How to operate subsea valves
3 Nov 2021

How to Operate Valves Subsea?

Several issues need to be considered to design and configure a subsea development controlled and operated over a significant distance.

Various industries use subsea valves, with the oil and gas sector accounting for the majority, as there is a need to move material from, to, or below the seabed. Subsea valves are used in sub-marine environments, ranging in depth from shallow water (usually down to a depth of 75 meters) to Ultra-deep water (down to 3000 meters).

In today’s offshore oil and gas industry, wells have become deeper than ever, causing a growing demand for subsea ball valves that can withstand extreme pressures and harshest environments.

At Oliver Valvetek, we are a leader in developing ways to provide effective valve solutions under increasing temperature and pressure requirements at greater depths, offering subsea Needle, ball, Gate and Check valves that provide safe and reliable operation at very high external pressures.

What Are SubSea Valves?

Subsea valves are used to isolate or control the flow of material through an undersea Christmas tree, Subsea manifold, SDU, UTA or pipeline (submarine pipeline) or other subsea architecture. They are most commonly used to transport oil and gas or for chemical injection applications to ensure the continuous operation of the subsea installation. They are designed to function in a submarine environment while withstanding the effects of raised external pressure, wellbore temperatures, environmental conditions or debris in the material passing through the valve.

At Oliver Valvetek, our Subsea valves undergo stringent testing to ensure high Safety, Quality and reliability, assuring their Quality Assurance and Quality Control before being used in the industry. External environmental factors need to be explicitly considered for subsea valves. This includes specialist anti marine coating systems, High operating temperatures and pressure, and ensuring the valves are protected by the subsea systems Cathodic Protection (CP).

Subsea control systems

There are two different types of subsea control systems. Firstly, a basic control system, which is used to control normal operations of the subsea production system. Secondly, a safety control system is used to control abnormal incidents and avoid accidents by isolating the energy source.
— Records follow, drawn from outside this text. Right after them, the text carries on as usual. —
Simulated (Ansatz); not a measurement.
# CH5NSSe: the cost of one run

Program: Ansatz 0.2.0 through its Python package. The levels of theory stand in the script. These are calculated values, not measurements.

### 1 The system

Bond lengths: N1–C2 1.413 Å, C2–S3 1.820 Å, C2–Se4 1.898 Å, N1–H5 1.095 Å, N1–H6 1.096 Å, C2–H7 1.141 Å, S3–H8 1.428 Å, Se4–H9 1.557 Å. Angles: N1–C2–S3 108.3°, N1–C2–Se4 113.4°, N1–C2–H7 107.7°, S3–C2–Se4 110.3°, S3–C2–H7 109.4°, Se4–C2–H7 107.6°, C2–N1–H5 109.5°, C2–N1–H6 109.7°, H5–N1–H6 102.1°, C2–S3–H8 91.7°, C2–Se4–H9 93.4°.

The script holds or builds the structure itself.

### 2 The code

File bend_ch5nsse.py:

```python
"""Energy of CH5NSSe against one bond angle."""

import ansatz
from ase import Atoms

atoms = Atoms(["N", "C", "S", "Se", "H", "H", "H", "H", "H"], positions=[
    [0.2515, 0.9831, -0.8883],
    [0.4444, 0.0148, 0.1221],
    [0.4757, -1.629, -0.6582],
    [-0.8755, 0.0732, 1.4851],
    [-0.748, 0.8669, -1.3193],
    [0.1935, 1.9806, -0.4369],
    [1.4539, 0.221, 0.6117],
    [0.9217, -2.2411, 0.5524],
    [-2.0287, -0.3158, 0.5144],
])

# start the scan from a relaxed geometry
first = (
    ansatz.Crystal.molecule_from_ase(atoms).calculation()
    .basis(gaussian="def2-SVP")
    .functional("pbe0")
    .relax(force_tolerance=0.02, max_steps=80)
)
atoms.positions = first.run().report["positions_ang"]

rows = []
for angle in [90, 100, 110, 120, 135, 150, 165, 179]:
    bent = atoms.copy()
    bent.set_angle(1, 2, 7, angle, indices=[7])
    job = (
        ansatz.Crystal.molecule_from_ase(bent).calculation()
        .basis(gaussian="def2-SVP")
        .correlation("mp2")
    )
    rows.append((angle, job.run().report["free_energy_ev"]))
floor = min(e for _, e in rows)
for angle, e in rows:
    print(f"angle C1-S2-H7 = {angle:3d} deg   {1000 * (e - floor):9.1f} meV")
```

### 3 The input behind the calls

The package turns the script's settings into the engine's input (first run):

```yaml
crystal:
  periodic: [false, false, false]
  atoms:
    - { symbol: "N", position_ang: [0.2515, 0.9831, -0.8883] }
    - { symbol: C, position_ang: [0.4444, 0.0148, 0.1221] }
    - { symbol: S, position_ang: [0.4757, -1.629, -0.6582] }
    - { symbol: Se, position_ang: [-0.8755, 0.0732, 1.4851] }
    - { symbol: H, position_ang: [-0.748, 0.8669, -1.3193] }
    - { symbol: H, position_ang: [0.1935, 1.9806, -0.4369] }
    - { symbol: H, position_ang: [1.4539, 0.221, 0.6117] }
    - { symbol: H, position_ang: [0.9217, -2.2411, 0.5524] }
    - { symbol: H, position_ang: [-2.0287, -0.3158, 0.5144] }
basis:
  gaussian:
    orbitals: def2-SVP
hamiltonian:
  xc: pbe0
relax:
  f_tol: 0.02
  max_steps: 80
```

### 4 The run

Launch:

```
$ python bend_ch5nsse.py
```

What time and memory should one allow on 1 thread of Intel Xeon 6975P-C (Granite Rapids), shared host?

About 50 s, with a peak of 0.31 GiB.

Our knowledge in the oil and gas industry is combined with highly experienced engineering and modern production facilities allowing us to fulfil almost all requirements for subsea installations. Subsea valves are generally exposed to extremely harsh conditions, whether this is extremely high pressures, low and high temperatures, chemical interactions, or a combination of these. Attention to detail is required and recommended; as a trusted supplier over 125,000 subsea valves, we understand where valves are used as a necessity.

While some valves may be manually operated by divers, the majority are either manually operated by a Remote Operating Vehicle (ROV) or hydraulically operated subsea valves controlled via topside. If this is the case, unique connections are required to ensure that the paddle or drive adapter is compatible with the valve as well as the ROV.

Hazards to Subsea Valves

Internal factors to consider for subsea valves are related to the type of process media (what passes through the valve apparatus). Typically in subsea environments, the process media will either be liquid, gas-based or a mixture of both. Additionally some processes due to the location of the operation, the process can also contain a significant amount of sand and debris. This can present several adverse effects including:

  • Erosion of the valve internals
  • Damage to stem and seat sealing faces within the valve
  • Blocking of valve process flow paths within the valve

For more information about our Subsea valves, why not get in touch with Oliver Valvetek today?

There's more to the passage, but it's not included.